The paper tackled the problem of high pre-processing costs and real-time deployment limitations in physical reservoir computing by introducing a heterogeneous memcapacitor-based system that exploits internal voltage offsets, achieving a prediction error of 0.00018 for a second-order nonlinear dynamical system and a normalized root mean square error of 0.080 for a chaotic Hénon map without input encoding.

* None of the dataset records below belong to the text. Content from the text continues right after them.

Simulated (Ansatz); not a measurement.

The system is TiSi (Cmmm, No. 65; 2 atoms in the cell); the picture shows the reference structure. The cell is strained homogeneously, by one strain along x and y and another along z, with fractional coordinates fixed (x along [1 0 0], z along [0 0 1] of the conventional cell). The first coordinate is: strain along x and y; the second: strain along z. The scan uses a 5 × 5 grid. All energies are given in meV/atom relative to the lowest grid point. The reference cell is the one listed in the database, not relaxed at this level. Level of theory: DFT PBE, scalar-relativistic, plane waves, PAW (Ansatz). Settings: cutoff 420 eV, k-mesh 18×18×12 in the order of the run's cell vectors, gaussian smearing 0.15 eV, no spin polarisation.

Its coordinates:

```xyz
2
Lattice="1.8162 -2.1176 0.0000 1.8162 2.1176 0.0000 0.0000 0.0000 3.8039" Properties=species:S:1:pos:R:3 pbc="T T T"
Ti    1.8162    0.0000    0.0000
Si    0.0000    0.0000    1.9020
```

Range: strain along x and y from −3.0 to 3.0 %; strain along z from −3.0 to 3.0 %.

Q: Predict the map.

Reservoir computing is a brain-inspired machine learning framework for processing temporal data by mapping inputs into high-dimensional spaces. Physical reservoir computers (PRCs) leverage native fading memory and nonlinearity in physical substrates, including atomic switches, photonics, volatile memristors, and, recently, memcapacitors, to achieve efficient high-dimensional mapping. Traditional PRCs often consist of homogeneous device arrays, which rely on input encoding methods and large stochastic device-to-device variations for increased nonlinearity and high-dimensional mapping. These approaches incur high pre-processing costs and restrict real-time deployment. Here, we introduce a novel heterogeneous memcapacitor-based PRC that exploits internal voltage offsets to enable both monotonic and non-monotonic input-state correlations crucial for efficient high-dimensional transformations. We demonstrate our approach's efficacy by predicting a second-order nonlinear dynamical system with an extremely low prediction error (0.00018). Additionally, we predict a chaotic Hénon map, achieving a low normalized root mean square error (0.080). Unlike previous PRCs, such errors are achieved without input encoding methods, underscoring the power of distinct input-state correlations. Most importantly, we generalize our approach to other neuromorphic devices that lack inherent voltage offsets using externally applied offsets to realize various input-state correlations. Our approach and unprecedented performance are a major milestone towards high-performance full in-materia PRCs.